By the end of this decade the last stragglers from the Sixties baby boom will have taken the plunge into home buying. Property ownership will top out somewhere between 70 to 75 per cent of the population, compared with today's 65 per cent. The massive growth of novice buyers that has relentlessly driven the market upwards since the war will be over.

We have just had a taste of what may be in store. Three years without first- time buyers brought prices down with a thump and locked more than a million into overpriced homes. But some sellers rediscovered an age-old remedy that may rescue the next generation of owners. They bartered property.

Exchanging homes is usually associated with postcards in newsagents' windows from council tenants who have no other way to move. Few owners see the advantages when there is a ready buyer around every corner. Even when those disappear they are locked in a system driven by agents and lenders who thrive off dealing, and lawyers who hate changes to their paperwork.

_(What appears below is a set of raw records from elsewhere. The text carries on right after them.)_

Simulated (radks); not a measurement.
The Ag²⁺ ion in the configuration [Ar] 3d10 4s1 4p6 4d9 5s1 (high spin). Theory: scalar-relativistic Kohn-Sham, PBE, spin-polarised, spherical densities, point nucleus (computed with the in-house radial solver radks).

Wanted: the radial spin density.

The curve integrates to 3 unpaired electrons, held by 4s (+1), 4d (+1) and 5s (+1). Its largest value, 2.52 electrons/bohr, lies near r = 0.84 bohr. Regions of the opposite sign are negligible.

Yet bartering can save time and money. Find someone who likes your place, see whether his suits you, then work out a settlement for the price difference. That is not always easy, but savings on agents' fees give both sides a cushion against any shortfall in the expected value of their homes .

Another useful benefit is that exchangers pay stamp duty only on the difference between the values of two properties. This was made even more attractive in the Budget, when the threshold at which duty comes into force was doubled. That eliminates any payment providing the two homes are within pounds 60,000 of each other.

But the main reason why bartering has taken off in the last couple of years is that it unchains owners from first-time buyers. Swappers deal only with one other owner. Conventional buyers and sellers, in the main, join a chain that cannot function without a first-time buyer at the beginning.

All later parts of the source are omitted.